The Isle of Saint Honorat off the coast of Cannes
This tiny island is so close to Cannes and the Cote d’Azur and yet it’s another world away…
Just in time to catch the 11.00am sailing from the Old Port of Cannes, I take a short but picturesque boat ride across the Bay of Cannes to the Islands of Lerins. The larger of the two islands is Ste. Margeurite where the ‘Man in the Iron Mask’ was said to be imprisoned in the fort that still stands. Its smaller neighbour is St. Honorat, and the boat docks in the narrow channel between the islands where a fleet of small craft idle in the crystal blue shallows. As I set foot on the cushion of pine needles onshore, I am greeted by a chorus of cicadas chirping in the canopy overhead.
St. Honorat is a mere 1.5km x 4km and currently home to twenty-one Cistercian monks of the ‘Abbaye de Lerins’, who live and work in silent prayer and have been cultivating their vines and skill since the middle ages. I venture along a shaded path and discover an ancient chapel – la Chapelle de St. Pierre – and in the hush of the dimly-lit room with simple stone altar below a crucifix, I admire an exhibit portraying the daily life of the monks.
I stroll past giant cacti and rock pools along the shore where visitors enjoy a refreshing swim. To one side lie the vineyards, stretching the length and breadth of the island, and to the other the sea. It is an oasis of calm, and as the midday sun beats down on the vivid bougainvillea and church bells peel, I arrive at the Abbey, its cobbled entrance beckoning. The cloister, draped in cascading plant life with old stone baths in the gardens opposite, leads me through a series of arches heralding the service to God and a calling to the Light. Inside, the Abbey is bare without frescos, stained glass windows or adornment, its plain wooden pews offering a cool and humble place of prayer. I sit in contemplation for a while savouring the cool. A tall, lone Monk walks by.
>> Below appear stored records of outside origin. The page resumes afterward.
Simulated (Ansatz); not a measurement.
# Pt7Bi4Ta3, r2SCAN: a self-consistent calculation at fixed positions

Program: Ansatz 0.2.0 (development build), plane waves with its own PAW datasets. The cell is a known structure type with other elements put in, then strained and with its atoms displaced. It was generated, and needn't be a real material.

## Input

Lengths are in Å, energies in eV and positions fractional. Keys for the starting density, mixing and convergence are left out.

Next to the Abbey is a boutique selling ‘les Products Monestiques’ – honey, soaps and most significantly wines, which are produced by the monks on an eight-hectare vineyard consisting of five micro-terroirs planted with red and white grape varieties. The grapes, the terroir and the climate magically blend together and the grapes are painstakingly harvested by hand, producing high quality wines (around 35,000 bottles a year), as well as liqueurs like ‘Lerincello’, for the past 150 years.
Outside, the heat is omni-present and I drink from an old well, turning the brass tap and filling my cupped hands. A dragonfly pauses in flight nearby and giant orange geraniums burst from wooden barrels along the sandy trails. Angelica flowers sway on long stems like huge dandelions. Yellow butterflies flutter in pairs among the foliage and white olive trees. As I peer over the sea wall, past the reconstruction of the Abbey’s Fort Tower, I look out across the Mediterranean sea towards North Africa and marvel at the giant expanse before me from this tiny, sacred isle.
For lunch, I wander back past more chapels and ancient statues to the ‘La Tonnelle Restaurant” near the wharf and am seated at a table on the terrace overlooking the yachts. Thankfully, there is shade and a gentle sea breeze. I sip a cold beer and study the menu which offers either ‘Entree/Plat’ or ‘Plat/Dessert’ for 30 Euros. I choose the ‘Filet de Dorade’ (Sea Bream) with roasted new potatoes, cherry tomatoes and a puree of sweet potatoes followed by a delicious, fresh fig tart with glazed strawberry on top and a scoop of vanilla ice-cream, accompanied by a ‘Coup de Prosecco’! A perfect lunch to end a perfect day – so close to Cannes and the Cote d’Azur and yet another world away.
How to Get to Île Saint-Honorat
Shuttles from Cannes (Old Port):
Monday to Friday –
- Departures from Cannes: 10.00, 12.00, 14.00, 16.00
- Departures from Saint Honorat: 10.30, 12.30, 14.20, 16.30
Saturday, Sunday, Public Holidays & School Holidays –
- Departures from Cannes: 09.00, 10.00, 11.00, 12.00, 14.00, 15.00, 16.00
- Departures from Saint Honorat: 09.30, 10.30, 11.30, 12.30, 14.30, 15.30, 16.30
All Tickets are Round Trip:
Adult – 16.50 Euros
Teenager (13-18) – 15.00 Euros
Junior (8-13) – 11.00 Euros
Child (4-8) – 8.00 Euros
Under 4 years – Free
Group Rate – 15.00 Euros
Dogs are allowed on leash. Underground public parking is available in the Old Port of Cannes. It is a short walk to the boat dock from there.
It is advisable to buy tickets online before travel as this is a popular tourist attraction and queues can be long during summer months.
Further Information: [email protected]
La Tonnelle Restaurant: +126.96.36.199.54.08
(Closed from 31 October to mid April)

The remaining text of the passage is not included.